US Admits To Planting False Nuclear Evidence In Iran

Fact checked

Former Secretary of State Condoleezza Rice took to the witness stand for the prosecution in a criminal case against a former CIA officer on trial for leaking details of a top-secret spy program.

CIA leaked information reveals more than Condoleezza would like us to know

Back in 2003 the Bush administration tried to silence a New York Times story that was set to leak a CIA plot to undermine Iran’s nuclear program by secretly providing Tehran with faulty atomic weapon plans.

I was just following orders” – Condoleezza Rice

Condoleezza told Jurors that her attempt to silence the New York Times from publishing their article came as a direct order from President George W. Bush. She said: “The president and I talked about it and decided I should ask the New York Times leadership to come to the White House for a meeting to discuss why that story should not be published… I certainly understood the [implications] of the White House asking the New York Times not to publish a story. That’s why I talked first to the president about whether we should even do so”.

Uprooted Palestinians Blog reports:

Rice said she was gravely concerned when she heard the Times had gotten wind of the closely guarded CIA program, which involved a Russian nuclear engineer working with the spy agency to try to entice the Iranians into adopting designs altered by scientists at a U.S. national laboratory.

“It was one of the only levers that we believed we had — that the president had — to try to disrupt the Iranian nuclear program,” the former secretary of state and national security adviser said.

Talking points used by Rice at an April 2003 meeting with Risen and the then-chief of the Times’ Washington Bureau, Jill Abramson, show Rice didn’t hold back when describing the cataclysmic consequences that could flow from publishing the story.

“This information in the wrong hands could easily lead to the death of a U.S. citizen and conceivably contribute to the deaths of millions of innocent victims of a foreign nuclear weapons program,” Rice said, according to the talking points. She told jurors she hewed closely to the script but could not be sure she delivered them verbatim.

Rice also confirmed that at the meeting held in her office and attended by then-Director of Central Intelligence George Tenet she asked the Times not only to withhold the story but to cease reporting on it and to get rid of all documents relating to it.

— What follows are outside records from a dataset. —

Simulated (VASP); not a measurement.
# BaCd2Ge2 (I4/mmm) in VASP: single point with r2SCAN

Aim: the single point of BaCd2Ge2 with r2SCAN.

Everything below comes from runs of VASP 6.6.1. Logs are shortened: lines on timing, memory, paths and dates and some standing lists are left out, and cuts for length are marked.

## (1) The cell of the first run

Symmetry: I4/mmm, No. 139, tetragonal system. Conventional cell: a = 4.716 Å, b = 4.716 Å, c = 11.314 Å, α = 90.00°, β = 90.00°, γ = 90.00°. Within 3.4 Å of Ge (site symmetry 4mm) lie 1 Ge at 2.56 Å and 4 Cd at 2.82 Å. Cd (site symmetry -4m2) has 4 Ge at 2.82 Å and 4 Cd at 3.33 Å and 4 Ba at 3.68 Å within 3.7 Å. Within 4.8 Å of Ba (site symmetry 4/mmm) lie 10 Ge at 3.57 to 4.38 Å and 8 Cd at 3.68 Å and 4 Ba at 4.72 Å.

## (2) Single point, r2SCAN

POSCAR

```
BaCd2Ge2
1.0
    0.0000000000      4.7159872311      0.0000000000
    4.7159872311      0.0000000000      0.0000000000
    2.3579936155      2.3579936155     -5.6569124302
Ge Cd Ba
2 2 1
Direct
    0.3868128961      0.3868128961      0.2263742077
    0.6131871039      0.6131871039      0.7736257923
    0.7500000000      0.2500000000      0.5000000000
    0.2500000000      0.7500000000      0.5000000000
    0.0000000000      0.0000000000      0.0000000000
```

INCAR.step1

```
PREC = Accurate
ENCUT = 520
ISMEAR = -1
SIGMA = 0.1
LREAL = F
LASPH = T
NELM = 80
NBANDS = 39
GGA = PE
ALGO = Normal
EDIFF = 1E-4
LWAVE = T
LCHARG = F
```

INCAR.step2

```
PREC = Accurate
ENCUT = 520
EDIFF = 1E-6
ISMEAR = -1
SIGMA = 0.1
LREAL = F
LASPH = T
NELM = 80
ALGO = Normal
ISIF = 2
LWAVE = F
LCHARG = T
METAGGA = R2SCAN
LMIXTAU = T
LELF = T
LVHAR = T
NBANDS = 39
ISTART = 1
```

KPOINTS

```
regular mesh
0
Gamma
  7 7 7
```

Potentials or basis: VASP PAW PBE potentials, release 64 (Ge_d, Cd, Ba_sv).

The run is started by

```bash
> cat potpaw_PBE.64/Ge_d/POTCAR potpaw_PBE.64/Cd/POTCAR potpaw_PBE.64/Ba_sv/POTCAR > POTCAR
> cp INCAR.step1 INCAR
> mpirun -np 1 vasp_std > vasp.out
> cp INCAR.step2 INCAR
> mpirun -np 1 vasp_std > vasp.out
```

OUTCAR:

“I asked if they had any materials, they would destroy them,” said Rice, who was serving as national security adviser at the time. “I knew they wouldn’t give them back to us.”

The Times ultimately declined to run the story. However, Risen published it three years later in his book “State of War.”

Whistleblower Jeffrey Sterling indicted on 10 felony counts

After the book was published, the FBI stepped up a criminal investigation into the leak. Sterling, one of several former CIA handlers for the Russian engineer at the center of the operation, was indicted in 2010 on charges that he leaked details of the operation to Risen. The ex-CIA officer faces 10 felony counts, including unauthorized disclosure of national defense information, mail fraud and obstruction of justice.

Rice, now a professor at Stanford and a fellow at the Hoover Institution, was calm and composed during her time on the witness stand. However, she was notably more cooperative with the prosecution than with the defense.

Prosecutors appeared intent on using Rice’s testimony to establish the lengths to which the government had gone to prevent the story from getting out and to underscore for jurors that the information was so potentially damaging to U.S. national security that the Times declined to run it.
However, the prosecution initially said it preferred to avoid imposing the inconvenience of testifying on Rice and instead sought simply to show jurors the talking points she read at the 2003 meeting with the Times.

U.S. District Court Judge Leonie Brinkema rejected that proposal.